The dollar slipped against a basket of currencies on Friday but stayed on track for weekly gains as investors readied for April’s U.S. non-farm payrolls report.
The dollar index was down 0.1 percent at 93.697 .DXY, having gained around 2 percent from a trough of 91.919 hit earlier this week and which was its lowest since January 2015.
It was 0.2 percent lower against the yen at 107.04 yen JPY=, having risen for three straight days to pull away from an 18-month low of 105.55 struck on Tuesday. It was on course for a weekly gain of 0.6 percent versus the yen.
The euro, which rose to an eight-month peak of $1.1616 on Tuesday, was steady at $1.1415EUR=.

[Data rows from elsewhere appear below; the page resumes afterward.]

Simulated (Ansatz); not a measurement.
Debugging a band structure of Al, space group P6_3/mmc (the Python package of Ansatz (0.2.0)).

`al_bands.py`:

A Reuters survey showed economists expect U.S. payrolls to have risen by 202,000 in April after increasing by 215,000 in March. ECONUS A weaker-than-expected ADP report this week has tempered market expectations of a robust reading on Friday.
“It will need a significant upside surprise from the jobs report for the dollar to change trend,” said Yujiro Goto, currency strategist at Nomura. “We expect gains in dollar/yen to be capped around 108 and similarly downside for the euro will be limited.”
Some large funds have been cutting favorable bets on the dollar amid uncertainty over when the Federal Reserve will raise rates. Investors only see a 13 percent chance that the Fed will hike in June, according to CME’s FedWatch.
On Friday, Morgan Stanley upgraded its euro/dollar forecasts and downgraded its outlook for dollar/yen, saying the European Central Bank and the Bank of Japan, which are both battling to ward off deflationary pressures, are running out of options to curb the strength of their currencies.
It expects dollar/yen at 103 yen in the end of the second-quarter, compared with its previous forecast of 110, while the euro is expected to rise to $1.16, up from an earlier forecast of $1.06.
The Australian dollar shed 1.3 percent to a two-month low of $0.7361 AUD=D4 after the Reserve Bank of Australia (RBA) slashed its inflation forecasts, suggesting the door was open for another interest rate cut.